24.2.11

When I went to see The King's Speech with some colleagues, our comments afterward were mostly focused on the historical oddities of the film: the way constitutional and historical issues are e-x-p-l-a-i-n-e-d very slowly so the American audience will be able to follow them or the odd appearance of Winston Churchill halfway through the film, as a recognizable figure who serves as Greek chorus. The absence of politics was noted but not expanded upon.

I find this argument about why the lack of politics is a severe problem for the film rather compelling. An excerpt:

Maybe it’s my Jewish-ness that prevents me from giving in fully to the iconic depiction of George VI. Yet that doesn’t make me angry or hyper-critical of the film; merely disappointed. If Bertie had doubts, to me that makes him so much more a conflicted and complex character; if that’s true, did he doubt more than just his ability to speak into a microphone? Did he doubt his own message at first, and come to realize later in the war that the fight against Germany was a fight for the greater good of the world? When trying to separate the issues within The King’s Speech, how do we evaluate such vagaries as the definitions of “embellishment” or “convenience”? How do we evaluate the personal nature of the script; does Seidler’s previously unsuccessful work mean he captured his own life’s lightning in a bottle, or that this talent was hidden beneath his lack of opportunities from major studios?
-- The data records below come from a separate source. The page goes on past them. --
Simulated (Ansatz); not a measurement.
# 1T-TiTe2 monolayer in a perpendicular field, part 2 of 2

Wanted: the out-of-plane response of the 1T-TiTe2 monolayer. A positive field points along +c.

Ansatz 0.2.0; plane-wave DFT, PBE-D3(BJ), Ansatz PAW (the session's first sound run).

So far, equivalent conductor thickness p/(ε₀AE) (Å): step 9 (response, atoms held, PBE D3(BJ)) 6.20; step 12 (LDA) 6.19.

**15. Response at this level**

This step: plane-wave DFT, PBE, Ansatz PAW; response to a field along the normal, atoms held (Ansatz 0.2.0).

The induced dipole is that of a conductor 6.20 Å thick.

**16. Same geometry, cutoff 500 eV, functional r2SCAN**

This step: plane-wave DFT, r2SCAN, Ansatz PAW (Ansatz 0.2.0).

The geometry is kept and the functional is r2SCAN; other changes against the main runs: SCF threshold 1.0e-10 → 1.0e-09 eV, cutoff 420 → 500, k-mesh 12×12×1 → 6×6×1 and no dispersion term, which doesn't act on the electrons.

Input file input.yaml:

Am I being selfish in that the policies of the Nazi party are never confronted? Am I playing into a pre-conceived stereotype as the historically-hated Jew? One thing that’s universally true is that all of us able-bodied Israelites have ties to the war and Europe. Most of my family visited Israel, many to the concentration camps of Bergen-Belsen and Auschwitz and Ravensbruck. My Grandmother never knew what happened to one of her uncles, he who went back to Poland to try and rescue family members only to never have returned. I’m not in deepest touch with my Jewish roots as some of you are, but try spending one solitary night tour in the near-empty United States Holocaust Memorial Museum. Walking those sterile glass halls in sensory-depriving silence, in full view of humanity’s worst faculties, you are cognizant of the painful steps it took to birth the generations before you. It’s this that leaves me disappointed in The King’s Speech, disappointed that the perceived reason so many marshaled off to war, and others hid in the subways during air raids, is such a small footnote in what is being labeled as a great film with a greater message.

In other words, the movie wants giddy thrill of confronting Hitler without the messy reality of 1930s British politics.